In this problem, you will analyze the Stat 100 survey 3 data in Fall 2015. The csv file can be downloaded here. The column variables are described on this webpage. The purpose of this exercise is to find out if there is any association between happiness (a person’s subjective well-being) and a person’s temperament (introvert/extrovert/ambirvert).

a. (2 points)

Create box plots of happiness for the introverts, extroverts and ambiverts. Add the group means to the box plots.

# Load the data to R:
survey <- read.csv("Stat100_2015fall_survey03.csv")

# Create box plots
plot(happiness ~ temperament, data=survey, las=1)
# Calculate group means
group_means <- tapply(survey$happiness, survey$temperament, mean)
# Add group means with red points
points(group_means, col="red", pch=16)

b. (3 points)

Perform an F-test to determine if there are any significant differences on the reported scale of happiness among introverts, extroverts and ambiverts. (2 pts)

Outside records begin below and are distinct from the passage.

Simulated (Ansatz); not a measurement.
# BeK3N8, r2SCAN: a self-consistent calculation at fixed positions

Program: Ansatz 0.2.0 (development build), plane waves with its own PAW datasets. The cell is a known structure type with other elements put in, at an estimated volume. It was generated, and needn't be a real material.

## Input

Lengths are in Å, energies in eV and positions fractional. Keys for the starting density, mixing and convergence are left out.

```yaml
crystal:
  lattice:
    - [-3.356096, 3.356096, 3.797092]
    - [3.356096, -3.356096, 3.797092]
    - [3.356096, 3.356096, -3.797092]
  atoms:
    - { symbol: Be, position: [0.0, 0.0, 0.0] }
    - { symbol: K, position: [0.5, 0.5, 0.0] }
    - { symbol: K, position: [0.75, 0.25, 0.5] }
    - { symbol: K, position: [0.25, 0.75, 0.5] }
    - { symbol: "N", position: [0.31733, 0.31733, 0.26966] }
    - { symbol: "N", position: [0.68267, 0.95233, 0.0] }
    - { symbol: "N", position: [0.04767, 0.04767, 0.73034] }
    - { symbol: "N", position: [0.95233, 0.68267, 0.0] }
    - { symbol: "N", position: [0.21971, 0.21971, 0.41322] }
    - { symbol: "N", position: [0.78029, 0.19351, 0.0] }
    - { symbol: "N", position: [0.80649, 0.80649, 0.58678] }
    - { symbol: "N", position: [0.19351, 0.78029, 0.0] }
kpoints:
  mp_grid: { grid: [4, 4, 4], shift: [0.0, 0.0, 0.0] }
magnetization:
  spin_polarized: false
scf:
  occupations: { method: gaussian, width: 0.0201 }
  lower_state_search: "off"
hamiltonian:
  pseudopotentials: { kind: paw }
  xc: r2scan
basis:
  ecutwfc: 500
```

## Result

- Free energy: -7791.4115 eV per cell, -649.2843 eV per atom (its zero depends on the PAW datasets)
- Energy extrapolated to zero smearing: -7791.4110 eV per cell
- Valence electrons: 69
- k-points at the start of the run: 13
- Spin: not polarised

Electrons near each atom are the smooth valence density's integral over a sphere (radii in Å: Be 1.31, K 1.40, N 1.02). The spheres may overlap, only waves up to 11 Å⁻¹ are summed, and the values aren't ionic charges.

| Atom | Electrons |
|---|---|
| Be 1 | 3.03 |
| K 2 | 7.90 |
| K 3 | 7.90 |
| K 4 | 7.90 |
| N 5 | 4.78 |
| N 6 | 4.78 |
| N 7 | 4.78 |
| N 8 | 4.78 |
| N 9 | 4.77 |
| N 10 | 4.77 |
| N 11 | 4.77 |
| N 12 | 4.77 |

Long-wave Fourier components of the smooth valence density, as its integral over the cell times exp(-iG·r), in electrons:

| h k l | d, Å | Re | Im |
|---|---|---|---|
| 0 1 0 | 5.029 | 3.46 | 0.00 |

The R command for the F-test is

summary(aov(happiness ~ temperament, data=survey))
              Df Sum Sq Mean Sq F value   Pr(>F)    
temperament    2    128   64.05   13.64 1.43e-06 ***
Residuals   1042   4894    4.70                     
---
Signif. codes:  0 '***' 0.001 '**' 0.01 '*' 0.05 '.' 0.1 ' ' 1

Report the p-value and state your conclusion. (1 pt)

From the output, the p-value is 1.43×10-6. This means that at least one group is significantly different from the other.

c. (4 points)

Perform pairwise t-tests with Bonferroni correction to adjust the p-values. (2 pts)

Pairwise t-tests with Bonferroni correction:

pairwise.t.test(survey$happiness, survey$temperament, p.adjust="bonferroni")

    Pairwise comparisons using t tests with pooled SD 

data:  survey$happiness and survey$temperament 

          Ambivert Extrovert
Extrovert 0.0164   -        
Introvert 0.0016   7.4e-07  

P value adjustment method: bonferroni 

Determine from the adjusted p-values which pairs of groups show significant differences at the 5% level. (2 pts)

All of the adjusted p-values are less than 5%, which means that all pairs of groups show significant differences at the 5% level.

d. (5 points)

Perform a randomization test by scrambling the happiness variable and calculate the values of R2 of the scrambled data. Repeat the experiment at least 5000 times. (3 pts)

Note: The result of your randomization test must be reproducible. Therefore, you must set a seed number before calling any function involving random numbers. Use set.seed(your UIN number). You can simply follow the procedure in this week’s notes. You are not required to optimize the code.

Following the same method as in this week’s notes, the code is as follows.

# Define a function that computes R^2
computeR2 <- function(y,x) {
  summary(lm(y~x))$r.squared
}

# Compute the original R^2
(R20 <- computeR2(survey$happiness, survey$temperament))
[1] 0.02550464
# Perform randomization test. Do 5000 experiments 
set.seed(69678689)
R2 <- replicate(5000, computeR2(sample(survey$happiness),survey$temperament))

Make a histogram of these R = \(\sqrt{R^2}\) and indicate the position of the original R (from the unscrambled data). (2 pt)

hist(sqrt(R2), freq=FALSE,breaks=50, xlim=c(0,0.2), xlab="R")
# Add a vertical line at the position of the original R
abline(v=sqrt(R20), col="red")

e. (3 points)

Use the result of (d) to estimate the p-value. How does this estimated p-value compare to the one computed in part (b)?

The estimated p-value is the fraction of the values in R2 greater than R20:

(p_estimate <- mean(R2>R20))
[1] 0

The value is 0. This means that none of the 5000 values in R2 is greater than R20. So the estimated p-value is less than 1/5000 or 2×10-4. This is consistent with the p-value 1.43×10-6 calculated from the F statistic in part (b).